Saturday, 7 July 2012

Item 9: Always override hashCode when you override equals


A common source of bugs is the failure to override the hashCode method. You must override hashCode in every class that overrides equals.

Here is the contract, copied from the Object specification [JavaSE6]:

• Whenever it is invoked on the same object more than once during an execution of an application, the hashCode method must consistently return the same integer.

• If two objects are equal according to the equals(Object) method, then calling the hashCode method on each of the two objects must produce the same integer result.

• It is not required that if two objects are unequal according to the equals(Object) method, then calling the hashCode method on each of the two objects must produce distinct integer results.
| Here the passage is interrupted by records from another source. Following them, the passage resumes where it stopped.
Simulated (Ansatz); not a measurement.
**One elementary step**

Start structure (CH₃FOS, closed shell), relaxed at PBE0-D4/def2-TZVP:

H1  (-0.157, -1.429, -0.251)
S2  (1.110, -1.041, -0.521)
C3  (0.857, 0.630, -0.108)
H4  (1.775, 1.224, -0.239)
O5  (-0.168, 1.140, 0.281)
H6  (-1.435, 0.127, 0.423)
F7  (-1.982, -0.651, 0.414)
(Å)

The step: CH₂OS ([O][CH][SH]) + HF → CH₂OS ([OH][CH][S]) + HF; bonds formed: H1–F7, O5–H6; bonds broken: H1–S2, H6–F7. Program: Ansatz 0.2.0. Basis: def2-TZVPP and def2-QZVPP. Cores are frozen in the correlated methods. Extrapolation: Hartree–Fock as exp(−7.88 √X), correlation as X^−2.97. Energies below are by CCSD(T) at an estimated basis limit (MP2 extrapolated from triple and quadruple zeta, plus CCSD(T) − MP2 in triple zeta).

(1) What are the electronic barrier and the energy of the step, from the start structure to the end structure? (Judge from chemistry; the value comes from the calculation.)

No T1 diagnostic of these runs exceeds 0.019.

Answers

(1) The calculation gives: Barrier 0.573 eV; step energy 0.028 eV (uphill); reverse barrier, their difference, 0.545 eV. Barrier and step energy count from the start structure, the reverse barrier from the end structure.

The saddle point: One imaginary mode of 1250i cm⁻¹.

The key provision that is violated when you fail to override hashCode is the second one: equal objects must have equal hash codes.

For example, consider the following simplistic PhoneNumber class, whose equals method is constructed according to the recipe in Item 8, but doesn’t override hashCode method. Suppose you attempt to use this class with a HashMap:

Map<PhoneNumber, String> m
= new HashMap<PhoneNumber, String>();
m.put(new PhoneNumber(707, 867, 5309), "Jenny");

At this point, you might expect m.get(new PhoneNumber(707, 867, 5309)) to return "Jenny", but it returns null. Notice that two PhoneNumber instances are involved: one is used for insertion into the HashMap, and a second, equal, instance is used for (attempted) retrieval. The PhoneNumber class’s failure to override hashCode causes the two equal instances to have unequal hash codes, in violation of the hashCode contract.

Fixing this problem is as simple as providing a proper hashCode method for the PhoneNumber class. So what should a hashCode method look like? It’s trivial to write one that is legal but not good. This one, for example, is always legal but should never be used:

// The worst possible legal hash function - never use!
@Override public int hashCode() { return 42; }

It ensures that every object has the same hash code. Therefore, every object hashes to the same bucket.

Luckily it’s not too difficult to achieve a fair approximation. Here is a simple recipe:

1. Store some constant nonzero value, say, 17, in an int variable called result.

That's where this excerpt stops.